MP, You make waaaay too many assumptions about me. You are dead wrong in every one. My life’s work is all about people and community. Read the initial post again. I believe we all get along on our beaches just fine without an abusive lawsuit or loud public campaign against private owners.
You seem to think sand is different than dirt, a riverbank, an island, a mountaintop. In this case, where deeded property was sold to private individuals, it’s the same. If your property deed boundary is the Mean High Tide Line on the beach, then you own everything landward until the next boundary, like every other property in America.
The property is sold at market value. Market value is determined by supply and demand. There are few private islands for sale, scarcity drives up their price. There are few mountaintops available, supply and demand increases that price. Riverbanks are more rare than farmland, hence a supply and demand price increase. Property on the bay is 4 times as expensive as exact same property one mile inland. There is limited amount of private beach available, short supply, high demand, up goes the price.

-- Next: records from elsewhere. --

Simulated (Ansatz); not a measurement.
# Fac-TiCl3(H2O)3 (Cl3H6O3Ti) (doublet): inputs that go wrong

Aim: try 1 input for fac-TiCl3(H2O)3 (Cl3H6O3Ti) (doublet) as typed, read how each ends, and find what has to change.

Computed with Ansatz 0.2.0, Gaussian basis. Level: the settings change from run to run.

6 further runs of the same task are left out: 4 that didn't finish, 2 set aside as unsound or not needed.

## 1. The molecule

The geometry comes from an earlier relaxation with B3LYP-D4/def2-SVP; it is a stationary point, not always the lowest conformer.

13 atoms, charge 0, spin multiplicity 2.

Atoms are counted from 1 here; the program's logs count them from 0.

Your world view is appropriate if the property were not private. Unfortunately for your argument, In Walton County, about 50% of the dry sand beach was sold as private property. It’s not about power you see, it’s about the president of private property rights, bought at free market, high prices. Along with the deed and rights that go along with it. No conspiracy, no movement, no power, no shadows in the night. Just folks paying higher prices for a scarce resource on the free market.